The New Legal Landscape for Text Mining and Machine Learning

From AcaWiki
Jump to: navigation, search

Citation: Matthew Sag The New Legal Landscape for Text Mining and Machine Learning.
Internet Archive Scholar (search for fulltext): The New Legal Landscape for Text Mining and Machine Learning
Wikidata (metadata): Q64475810
Download: https://ssrn.com/abstract=3331606
Tagged:

Summary

Text and data mining (TDM) is firmly ensconced in the US as fair use, following Authors Guild cases vs Google Books and HathiTrust, which held that copying expression works for non-expressive uses is fair use, in line with core copyright concepts: copyright holder controls communication of original expression to the public, compare with non-expressive uses and idea-expression dichotomy.
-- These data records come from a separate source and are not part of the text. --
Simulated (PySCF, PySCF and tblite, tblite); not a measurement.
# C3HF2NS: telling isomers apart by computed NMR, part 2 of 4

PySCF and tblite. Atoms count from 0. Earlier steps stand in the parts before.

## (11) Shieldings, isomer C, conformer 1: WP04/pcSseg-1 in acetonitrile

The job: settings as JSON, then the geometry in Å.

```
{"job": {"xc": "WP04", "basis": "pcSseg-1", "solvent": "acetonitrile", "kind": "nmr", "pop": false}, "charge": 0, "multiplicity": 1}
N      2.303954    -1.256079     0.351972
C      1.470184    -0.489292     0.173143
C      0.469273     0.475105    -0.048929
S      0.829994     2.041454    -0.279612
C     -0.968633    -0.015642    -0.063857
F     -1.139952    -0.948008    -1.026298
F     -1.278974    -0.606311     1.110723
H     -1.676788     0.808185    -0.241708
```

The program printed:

However TDM is not on as solid ground outside the US, eg in the EU, due to lack of fair use which provides greater flexibility than limited statutory exceptions, and because a lower threshold required to trigger the reproduction right raises questions about derivative works and machine learning that US researchers can ignore.

Four conceptual stages of a TDM research project highlight other potential obstacles, e.g., contracts with holding institutions, CFAA, anti-circumvention:

  1. Access (either physical or digital);
  2. Extraction (copying);
  3. Mining (analytical processing, internal verification, and external validation)
  4. Use